Who better than Washington's controversial former first-rounder? Westbrook's few but celebrated flare-ups (a practice fight with Stephen Davis, a costly unsportsmanlike conduct penalty, disappointing production for a first rounder) doesn't help him in any controversy no matter how small. To the Cincinnati media, he has been nothing but candid, polite and accessible.

Both Bengals President Mike Brown and head coach Dick LeBeau think an inactive player's place is at the game, but Westbrook's image helped get him fried for doing something that is done commonly here.

"That's the way it's been my whole career," Westbrook said

Westbrook's gripe here is that as soon as he got healthy enough to play at the top of his game two weeks ago, the Bengals took him out of the starting lineup after he made four catches for 41 yards in the first three games, of which he stated two. Now he's been benched, he says, when he can finally catch the ball with two hands after breaking the navicular bone in his left wrist on the third day of training camp.

"I understand where they're coming from," Westbrook said. "I didn't produce when I was on the field, but I'm upset not being able to get back on the field to show what I can do. I can't predict the future. I don't know. I was accused of not being able to get off the press (coverage). How many one-handed guys you know get off the press?"

Steve Zucker, Westbrook's agent, said his client has no desire to get released and said he only wants to play. If the Bengals cut him, they would absorb a relatively small $350,000 bonus on this year's salary cap.

"He thinks he can help them," Zucker said. "He thinks he's finally healthy now and that he can play the way they want him to play now that his wrist is better. He's not looking to do anything but play."

Westbrook insists when he's healthy, "I produce.. . Put on any tape."

He says his first 19 NFL catches for 16.5 yards in 1995 had him in the running for NFL Rookie of the Year before his sprained knee took him out of five games. Two weeks after breaking his other navicular bone during his break-out season of '99, he started a stretch in which his final 24 catches went for 15.7 yards and for three touchdowns of 25 yards or longer.

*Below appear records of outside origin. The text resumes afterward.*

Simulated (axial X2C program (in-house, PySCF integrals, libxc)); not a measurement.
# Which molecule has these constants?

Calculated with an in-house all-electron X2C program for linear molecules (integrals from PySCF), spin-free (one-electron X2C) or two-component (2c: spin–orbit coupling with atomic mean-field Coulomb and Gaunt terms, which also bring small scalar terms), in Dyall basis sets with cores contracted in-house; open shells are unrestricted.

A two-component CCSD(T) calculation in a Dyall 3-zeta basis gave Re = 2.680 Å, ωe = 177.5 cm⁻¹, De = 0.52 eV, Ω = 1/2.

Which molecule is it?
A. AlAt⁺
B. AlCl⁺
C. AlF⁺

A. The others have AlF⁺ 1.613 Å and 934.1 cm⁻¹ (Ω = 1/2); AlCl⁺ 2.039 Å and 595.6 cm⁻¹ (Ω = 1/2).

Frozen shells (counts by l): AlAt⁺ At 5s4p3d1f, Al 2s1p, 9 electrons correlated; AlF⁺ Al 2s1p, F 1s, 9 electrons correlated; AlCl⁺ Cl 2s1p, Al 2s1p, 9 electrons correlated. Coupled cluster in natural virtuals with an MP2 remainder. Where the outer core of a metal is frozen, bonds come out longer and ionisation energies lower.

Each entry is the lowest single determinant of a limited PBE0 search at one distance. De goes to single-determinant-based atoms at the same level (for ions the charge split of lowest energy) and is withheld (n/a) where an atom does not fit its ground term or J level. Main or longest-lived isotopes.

Brown, who has never had problems giving players second chances, won't write off Westbrook yet.

"You'd like him to have been at the game," Brown said. "That's a sign of support and involvement with the team.

"He's had a tough time," Brown said. "He thinks he can. He's a good player. He wants to show what he can do, but he doesn't get the opportunity and that bothers him. Week after week when they score 30 points and you score seven or less, you can get a little bit testy."